Right now I am just writing my design document. I am trying to narrow the functionality down to the minimum necessary features for an alpha. Again, want to use Axon in much the same way that a TCP/IP network stack is layered.

I am not sure if this addresses your needs, but it would be awesome if more people got involved.

you dont want to know my thoughts on coffeescript :p haha

Ha, I think you just told me.

I have been playing with this for a bit and have a few thoughts.

  1. Akka/Erlang use a supervisor model, where actors are responsible for booting and maintaining child actors. I am going to avoid this model for start.
  2. I want to be able to have multiple actors per process, the Axon socket is just a transport protocol used when crossing the network.
  3. I think using real routes is the way to go at first, i.e. //192.168.0.21/actor#mailbox. Location-agnostic names can be added later in the form of an alias.
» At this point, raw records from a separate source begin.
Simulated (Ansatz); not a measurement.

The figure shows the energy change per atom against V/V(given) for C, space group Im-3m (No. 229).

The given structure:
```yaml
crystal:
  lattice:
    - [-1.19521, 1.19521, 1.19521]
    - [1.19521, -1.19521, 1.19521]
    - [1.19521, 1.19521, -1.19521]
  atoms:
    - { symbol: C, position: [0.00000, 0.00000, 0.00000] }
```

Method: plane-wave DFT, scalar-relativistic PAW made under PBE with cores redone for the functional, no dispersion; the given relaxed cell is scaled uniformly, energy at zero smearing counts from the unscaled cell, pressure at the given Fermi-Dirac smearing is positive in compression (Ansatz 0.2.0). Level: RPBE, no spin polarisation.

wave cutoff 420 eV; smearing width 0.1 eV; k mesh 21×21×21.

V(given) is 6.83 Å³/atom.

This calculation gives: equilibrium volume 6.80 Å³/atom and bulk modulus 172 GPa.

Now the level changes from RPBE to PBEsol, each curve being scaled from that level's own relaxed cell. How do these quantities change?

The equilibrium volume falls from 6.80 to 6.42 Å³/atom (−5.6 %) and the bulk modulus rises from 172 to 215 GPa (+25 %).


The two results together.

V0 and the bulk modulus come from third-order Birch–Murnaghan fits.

I think I should separate out network transport as its own problem, but I had a few thoughts on that as well. There are two ways to network the hosts, with a star topology, or peer-to-peer with a central name server.

I think Axon is perfectly designed for the peer-to-peer approach, but actually fails with a centralized host. Axon sockets are send or receive oriented, when a start topology requires fully bi-directional sockets. A bi-directional solution would require each host opening a socket to listen on, but at that point you might as well go peer-to-peer.

Peer-to-peer is generally avoided whenever firewalls and proxies are in play, but I think the application of an actor system will generally occur in a VPC with full network access control.

Since the transport problem is actually a different problem to messaging, it makes sense to decouple the two interfaces.

" fails with a centralized host" not sure I follow there, but that's also not such a bad thing haha. For me at least I think ultimately axon shouldn't even be noticeable at whatever this higher abstraction is. Abstracting away what process/thread/machine the thing lives on is pretty nice from a dev stand-point and flexible in production. I haven't deployed anything in erlang so I'm not overly familiar with what their processes normally are but I definitely think there's quite a bit we could do.

As for bi-directional stuff we may be able to improve that, if either end goes down we already have most of the logic in place to re-establish the connections so it should be pretty trivial

fails with a centralized host

Sorry I should have clarified. When a centralize host is used, only the server needs to listen for incoming connections. Clients need only connect, then because a TCP socket is bi-directional messages can be send and received on the same connection. Axon sockets would require both the client and server listening for incoming connections.

However as you have pointed out, the underlying transport should be abstracted away entirely.

As for bi-directional stuff we may be able to improve that, if either end goes down we already have most of the logic in place to re-establish the connections so it should be pretty trivial

I agree, the underlying transport should handle re-connections, however I would like to make sure that undelivered/failed messages do not silently disappear. In distributed systems failure happens, but not knowing about failure can lead to inconsistencies.

I re-wrote my requirements doc to reflect the changes.
The code in the project does not reflect these changes yet. I think I need a better way to organize this.

yeah i'll see if we can expose some of the lower level messaging stuff so that it could be used in a more traditional server manner. I found the lack of anonymous clients a little strange with zmq at first but after a while the number of use-cases really go down since you have full control over the infrastructure, in our cases at least I haven't had much use for that

I think starting a listening port on each host is acceptable. That way peers can talk directly. In fact, at first I think messages destinations should just be URLs. e.g.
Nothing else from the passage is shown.